Closed gabemarx closed 2 years ago
After some digging I think I may have found my answer, but I would love for you to verify.
There are two separate sources of padding of n (number of instances):
Let's say the input x is a B x n x D shaped vector
First is in your code to prepare the array for PPEG. add_length (add_length = ceil(sqrt(n))^2 - n) is added to the end of the stack of vectors.
Then cls_token is added to the head of the stack.
So, h, the input of to the attention module is B x (n + add_length + 1) x D. Let's say n2 = n + add_length + 1.
The second source of padding is in the Nystromformer so that the sequence can be evenly divided by m (256) landmarks.

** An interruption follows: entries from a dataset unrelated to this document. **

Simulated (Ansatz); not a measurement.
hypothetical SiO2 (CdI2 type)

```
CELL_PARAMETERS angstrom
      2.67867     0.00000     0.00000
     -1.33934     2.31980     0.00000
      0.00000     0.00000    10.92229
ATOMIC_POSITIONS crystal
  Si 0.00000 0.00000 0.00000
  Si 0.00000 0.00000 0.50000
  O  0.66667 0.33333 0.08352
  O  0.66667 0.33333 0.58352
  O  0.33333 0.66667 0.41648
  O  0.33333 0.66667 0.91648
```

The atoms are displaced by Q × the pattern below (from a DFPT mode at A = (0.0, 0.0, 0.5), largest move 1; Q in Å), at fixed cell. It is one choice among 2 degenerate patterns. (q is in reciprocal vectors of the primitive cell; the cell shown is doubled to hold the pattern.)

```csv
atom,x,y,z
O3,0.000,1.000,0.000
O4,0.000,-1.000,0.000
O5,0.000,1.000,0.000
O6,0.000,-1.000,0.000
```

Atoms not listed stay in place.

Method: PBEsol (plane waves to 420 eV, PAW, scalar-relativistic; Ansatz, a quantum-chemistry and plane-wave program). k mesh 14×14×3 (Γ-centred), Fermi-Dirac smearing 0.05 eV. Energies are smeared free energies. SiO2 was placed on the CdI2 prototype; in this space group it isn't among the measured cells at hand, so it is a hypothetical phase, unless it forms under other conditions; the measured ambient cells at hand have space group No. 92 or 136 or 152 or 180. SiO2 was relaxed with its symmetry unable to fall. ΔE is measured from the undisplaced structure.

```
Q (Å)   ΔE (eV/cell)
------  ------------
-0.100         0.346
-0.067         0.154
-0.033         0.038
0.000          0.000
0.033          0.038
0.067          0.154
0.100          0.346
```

Then, if n2 % m > 0, padding = m - (n2 %m), else padding = 0. Padding is added to the front of the stack of arrays.
The output dimensions of the attention matrix are then B x n_heads x (n + add_length + padding + 1) x (n + add_length + padding + 1) So if I would like to slice out the relevant attention matrix (my feature vectors + cls_token) for all attention heads I would index: attention_matrix[0, :, padding:(padding + n +1), padding:(padding + n +1)]
I would love confirmation of whether this is correct. I would hate to incorrectly index my attention values and make incorrect heatmaps.
Yes, take out the attention weight value corresponding to cls_token
Hi,
I have very similar question, I am trying to generate the attention map. The attention matrix shape I have is as below: (1, 8, 5281,5281) where number of tiles in my slide has 5281. Now My question is what does 8 (number of heads) indicates and how to utilize that to plot heatmaps Do I need to merge the score with following step: (1, 5281,8,5281) then (1,5281,42248) Thanks in advance.
I had the same question here. Actually the attention matrix will have a dimention of the heads, right? For example, the batch size the num of heads feature map. Does anyone know how we can merge the score of the 8 heads? Thank you!
@YunanWu2168 did you figure this out?
Hello,
Really fantastic work, thank you for the excellent repo.
I want to apply this to my own dataset and would love to produce attention heatmaps like you did in the paper. I understand that the Nystromformer has a return_attn argument however I am confused by the dimensions that it returns. I played around with a toy dataset that had 1000 instances and it returned a 1 x nheads x 1280 x 1280 tensor. Confused how to take that 1280x1280 array and tease out the cls_token attention values.
Any advice?
Thanks so much!